Managing your own success is much like any other business project. It requires strategic thinking, good performance management, communication skills, leadership and a strong dose of humility.
Before you can deal with and manage your own success, you need to define what success means to you. Then you can develop a plan to help you achieve it.
It’s likely that plan will require at least some of the skills and tactics outlined here.
Of Forbes’ list of ten habits of successful people, seven happen before you arrive at work. Getting enough sleep, rising early, eating a good breakfast and avoiding the commute all help you be more effective at work.
Entrepreneur Richard Branson also stresses the importance of looking after yourself well – he says most of his good ideas strike when he’s relaxing in the bathtub!
Many successful people credit notetaking with helping them achieve. Behavioral science expert Caroline Webb, author of the excellent book How to Have a Good Day, recommends this approach: “Write it down as soon as it comes to mind. Use your intelligence for getting things done, rather than trying to remember what you need to do.”

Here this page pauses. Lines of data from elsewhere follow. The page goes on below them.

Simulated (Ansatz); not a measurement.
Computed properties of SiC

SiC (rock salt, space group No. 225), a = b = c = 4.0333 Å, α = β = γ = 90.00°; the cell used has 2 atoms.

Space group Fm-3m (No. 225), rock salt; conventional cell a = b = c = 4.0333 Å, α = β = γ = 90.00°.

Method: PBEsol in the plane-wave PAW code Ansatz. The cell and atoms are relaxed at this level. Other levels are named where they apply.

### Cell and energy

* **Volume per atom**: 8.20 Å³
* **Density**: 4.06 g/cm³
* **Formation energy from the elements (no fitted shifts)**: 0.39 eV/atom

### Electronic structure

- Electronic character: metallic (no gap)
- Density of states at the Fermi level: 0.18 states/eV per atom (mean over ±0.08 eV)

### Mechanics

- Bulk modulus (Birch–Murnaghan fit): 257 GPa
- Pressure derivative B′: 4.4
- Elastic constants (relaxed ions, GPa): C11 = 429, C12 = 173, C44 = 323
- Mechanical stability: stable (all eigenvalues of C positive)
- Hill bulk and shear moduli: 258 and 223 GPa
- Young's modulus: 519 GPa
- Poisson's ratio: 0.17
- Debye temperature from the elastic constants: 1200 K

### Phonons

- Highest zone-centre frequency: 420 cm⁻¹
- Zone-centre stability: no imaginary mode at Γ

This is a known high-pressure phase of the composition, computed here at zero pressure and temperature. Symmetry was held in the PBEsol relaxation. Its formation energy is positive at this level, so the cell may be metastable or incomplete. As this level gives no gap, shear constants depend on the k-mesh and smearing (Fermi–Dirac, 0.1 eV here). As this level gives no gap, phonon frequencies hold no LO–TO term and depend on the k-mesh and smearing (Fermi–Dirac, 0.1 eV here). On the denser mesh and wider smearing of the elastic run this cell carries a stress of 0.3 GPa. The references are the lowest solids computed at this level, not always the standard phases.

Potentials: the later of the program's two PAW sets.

If you aren’t a leader yet, take on responsibilities that demonstrate your potential. This is an approach taken by Theo Epstein, President of Baseball Operations for the Chicago Cubs, and named by Fortune magazine as the greatest leader in the world in 2017.
He makes the point, “Whoever your boss is, or your bosses are, they have 20 percent of their job that they just don’t like. So if you can ask them or figure out what that 20 percent is, and figure out a way to do it for them, you’ll make them really happy, improve their quality of life and their work experience.”
Success depends on active and honest performance management – both of your team and of yourself. Working with a mentor is a good way to solicit honest feedback and proactively plan your day-to-day strategies as well as your long-term career. For those further on in their career, working as a mentor can be just as insightful and rewarding.
John Kotter, Konosuke Matsushita professor of leadership at Harvard University, draws the distinction between management and leadership: while “management is a set of processes that keep an organization functioning … planning, budgeting, staffing, clarifying jobs, measuring performance, and problem-solving when results did not go to plan”, leadership is very different.
For Kotter, leadership “is about aligning people with the vision,that means buy-in and communication, motivation and inspiration”.
Communication skills aren’t only an important part of being able to do your day-to-day job effectively; they ensure your visibility within the organization and play an important role in building your professional network.
In today’s digitally connected world networking takes on even greater significance; bringing new opportunities – leading some commentators to argue that building and maintaining a wide, strong professional network is more important than your job for your long-term career success.